How exactly Tensor masking and indexing should be done in Tensorflow?

Question

I have been using TF for 2 years now and at each project, I have lots of non-sense error popping out for masking which usually are not helpful and don't indicate what actually is wrong. or worst than that, the result is wrong but no error. I always test the code outside the training loop with dummy data and it's fine. but in the training (calling fit), I don't understand what TensorFlow expects exactly. just for one example, can someone experienced please tell me why this code does not work for a binary cross-entropy, the result is wrong and model does not converge but no error in this case:

class MaskedBXE(tf.keras.losses.Loss):
    def __init__(self, **kwargs):
        super().__init__(**kwargs)
    def call(self, y_true, y_pred):
        y_true = tf.squeeze(y_true)
        mask = tf.where(y_true!=2)
        y_true = tf.gather_nd(y_true, mask)
        y_pred = tf.gather_nd(y_pred, mask)
        loss = tf.keras.losses.binary_crossentropy(y_true, y_pred)
        return tf.reduce_mean(loss)

while this works correctly:

class MaskedBXE(tf.keras.losses.Loss):
    def __init__(self, **kwargs):
        super().__init__(**kwargs)
    def call(self, y_true, y_pred):
        mask = tf.where(y_true!=2, True, False)
        y_true = y_true[mask]
        y_pred = y_pred[mask]
        loss = tf.keras.losses.binary_crossentropy(y_true, y_pred)
        return tf.reduce_mean(loss)

and for a categorical example, the opposite is true. I can't use the mask as an index like y_pred[mask], or y_pred[mask[0]], or using tf.squeeze() and so on. but using tf.gather_nd() works. I always try all the combination that I think is possible, I just don't get it why something so simple should be this hard and painful. is Pytorch like this too? I'm happy to switch if you know Pytorch doesn't have similar annoying details.

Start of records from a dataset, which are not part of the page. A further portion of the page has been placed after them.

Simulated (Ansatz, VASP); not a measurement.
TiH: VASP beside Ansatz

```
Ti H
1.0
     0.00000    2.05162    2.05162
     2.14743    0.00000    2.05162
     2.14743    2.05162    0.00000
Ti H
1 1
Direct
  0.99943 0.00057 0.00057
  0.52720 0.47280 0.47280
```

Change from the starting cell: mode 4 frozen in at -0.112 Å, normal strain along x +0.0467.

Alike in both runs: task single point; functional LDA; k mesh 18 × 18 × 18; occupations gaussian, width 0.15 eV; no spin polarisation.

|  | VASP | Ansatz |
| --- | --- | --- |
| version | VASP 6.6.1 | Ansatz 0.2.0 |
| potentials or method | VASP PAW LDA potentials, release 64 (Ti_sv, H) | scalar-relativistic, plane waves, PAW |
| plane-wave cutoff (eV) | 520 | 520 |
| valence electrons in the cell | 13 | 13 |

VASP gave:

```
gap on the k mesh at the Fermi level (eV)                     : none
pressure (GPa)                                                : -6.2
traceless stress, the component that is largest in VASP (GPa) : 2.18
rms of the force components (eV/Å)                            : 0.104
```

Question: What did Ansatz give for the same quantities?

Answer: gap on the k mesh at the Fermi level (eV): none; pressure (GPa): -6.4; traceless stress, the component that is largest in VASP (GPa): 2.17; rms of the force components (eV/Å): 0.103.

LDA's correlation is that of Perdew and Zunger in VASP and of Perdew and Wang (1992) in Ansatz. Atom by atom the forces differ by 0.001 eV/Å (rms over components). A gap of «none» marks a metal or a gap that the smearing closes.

EDIT 1: They work correctly outside training loop, or graph mode to be more exact.

y_pred = tf.random.uniform(shape=[10,], minval=0, maxval=1, dtype='float32')
y_true = tf.random.uniform(shape=[10,], minval=0, maxval=2, dtype='int32')

# first method
class MaskedBXE(tf.keras.losses.Loss):
    def __init__(self, **kwargs):
        super().__init__(**kwargs)
        
    def call(self, y_true, y_pred):
        y_true = tf.squeeze(y_true)
        mask = tf.where(y_true!=2)
        y_true = tf.gather_nd(y_true, mask)
        y_pred = tf.gather_nd(y_pred, mask)
        loss = tf.keras.losses.binary_crossentropy(y_true, y_pred)
        return tf.reduce_mean(loss)

    def get_config(self):
        base_config = super().get_config()
        return {**base_config}

# instantiate
mbxe = MaskedBXE()
print(f'first snippet: {mbxe(y_true, y_pred).numpy()}')


# second method
class MaskedBXE(tf.keras.losses.Loss):
    def __init__(self, **kwargs):
        super().__init__(**kwargs)
    def call(self, y_true, y_pred):
        mask = tf.where(y_true!=2, True, False)
        y_true = y_true[mask]
        y_pred = y_pred[mask]
        loss = tf.keras.losses.binary_crossentropy(y_true, y_pred)
        return tf.reduce_mean(loss)
    
    def get_config(self):
        base_config = super().get_config()
        return {**base_config}
    
# instantiate
mbxe = MaskedBXE()
print(f'second snippet: {mbxe(y_true, y_pred).numpy()}')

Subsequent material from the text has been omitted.